Setting Expectations: Does Sales Get a Bum Rap?

Don’t play the blame game

It’s easy to point the finger at salespeople, but when it comes to improperly set expectations, customers themselves are sometimes to blame. CSMs should resist jumping to conclusions and leaders should implement safeguards.

Criticizing salespeople for over-selling is certainly justifiable. Driven by quota pressure or their own greed, salespeople can sometimes qualify opportunities poorly or make wild promises in order to close a deal. Customer Success professionals are then left to clean up the mess. They must work especially hard to regain trust, overcoming a disastrous first impression that the customer’s been lied to. It’s frustrating for everyone.

Regardless of what salespeople do, however, buyers are sometimes the ones at fault when their own beliefs don’t match reality. How does this happen? They’re human. It turns out they suffer the same systematic judgment errors we all do.

Caveat emptor

Under U.S. law, buyers are afforded certain legal rights when dealing with vendors. In the case of problems, the courts say customers can return or reject products, or require that any defects in workmanship be remedied or cured at the vendor’s expense.

Few software companies, however, go beyond these basic buyer protections. In fact, many specifically add disclaimers to limit their liability for merchantability (meeting marketing claims), fitness for a particular purpose, or any damages that could arise from the purchase or use of software. This means it’s up to the customer to make an informed buying decision.

The law expects customers to make logical, rational choices. The problem, of course, is that we humans tend to do just the opposite.

Systematic errors

Neuroscientists say humans are always of two minds, the rational and the emotional. System 1 is our ancient, intuitive, reflexive self which operates according to simple rules. System 2 is our relatively new, logical, reflective self which deals well with ambiguity and nuance. We are most familiar with the internal dialogue of our System 2, but System 1 is always on and running in the background, swaying every choice we make. In fact, mounting evidence suggests that all decisions are made by System 1. Our subconscious simply fools us into believing otherwise.

System 1 is incredibly fast and powerful, but it can be heavily biased, causing us to make irrational judgments. For instance, scientists have shown that language alone can alter people’s behaviors. In one experiment, 93% of PhD students registered early when a penalty for late registration was emphasized, but only 67% did when it was presented as a discount. Framing effects is just one example. We are blissfully unaware that our subconscious routinely places a heavy hand on our decision making scale.

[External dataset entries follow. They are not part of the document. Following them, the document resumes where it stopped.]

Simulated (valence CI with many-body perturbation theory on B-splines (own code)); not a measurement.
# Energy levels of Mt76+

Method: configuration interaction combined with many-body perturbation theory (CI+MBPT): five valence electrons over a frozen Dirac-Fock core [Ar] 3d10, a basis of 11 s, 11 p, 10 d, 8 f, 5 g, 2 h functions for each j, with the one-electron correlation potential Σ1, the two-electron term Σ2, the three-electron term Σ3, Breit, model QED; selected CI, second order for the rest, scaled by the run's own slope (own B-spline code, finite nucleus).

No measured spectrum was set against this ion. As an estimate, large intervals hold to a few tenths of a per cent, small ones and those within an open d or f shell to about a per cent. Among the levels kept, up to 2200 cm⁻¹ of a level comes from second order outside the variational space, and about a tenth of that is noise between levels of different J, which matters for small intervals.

Nobel Laureates Daniel Kahneman, Amos Tversky, and Richard Thaler studied irrational side of human decisions, creating the new field of behavioral economics. They identified a number of heuristics, or decision rules, System 1 relies upon to make quick judgments. These rules distort logic, causing people to jump to the wrong conclusions. Critical thinking is entirely absent with System 1, and if System 2 fails to check assumptions, decisions made on impulse will stand. When people feel stressed or depleted, as is often the case in modern business, these effects magnify.

That’s what you heard, but that’s not what we meant 

The customer’s human nature can lead to dangerously mis-set expectations. Absent direct experience, the mind fills in the blanks. The heuristics customers automatically rely on can cause significant headaches for people working downstream after the sale, such as:

  • Causal errors. System 1 responds strongly to coherent stories and presumes cause-and-effect when it’s not warranted. Prospects may, for example, read a success story about a customer in a similar industry and simply assume the product also fixes their particular problem without questioning the validity of the assumption.
  • Anchoring effects. People inappropriately weight the first tidbit of information (often a number) more heavily than data that follows. For example, a sales prospect may hear “amazing 40% improvement in the first thirty days” and use it as their starting benchmark instead of basing it upon the typical, average results.
  • Confirmation bias. People tend to notice information that supports their beliefs and ignore information that contradicts them. Once System 1 sets an expectation or anchor, customers will stubbornly adhere to it, such as dismissing more conservative outcome estimates raised by others.
  • Planning fallacy. Humans regularly underestimate the time, cost and effort required to complete tasks. We’re naturally programmed to be optimistic, perhaps because it encourages persistence in the face of obstacles. Even without a salesperson’s glowing predictions, customers are likely to favor the best-case timeline for deployment rather than the realistic one.

How can companies ensure customers preserve reasonable expectations throughout the sales process, regardless of who sets them? Prompting customers to think analytically at certain times triggers their System 2 processes, suppressing System 1’s propensity for exaggeration.

It’s easy to activate critical thinking and keep customers grounded. Salespeople can be trained to go beyond a basic demo and ask the customer to verify that the product meets their specific needs. Company leaders can insert a standard slide in the sales deck that shows the average and distribution of customer outcomes, encouraging thoughtful discussions about how to maximize results. Closing rates won’t be affected, and it’s still OK to highlight the eye-popping, exceptional cases, provided sellers acknowledge them for what they are. If the firm clearly and carefully separates what’s expected from what’s possible, prospects can still get excited about the upside while maintaining an appreciation for what’s likely.

CSMs, just like the customers they serve, should avoid jumping to conclusions: salespeople are not always at fault when customers believe unrealistic outcomes. And when companies understand how cognitive biases work and prevent customers from suffering the consequences of their own human nature, new business relationships can reliably get off on the right foot.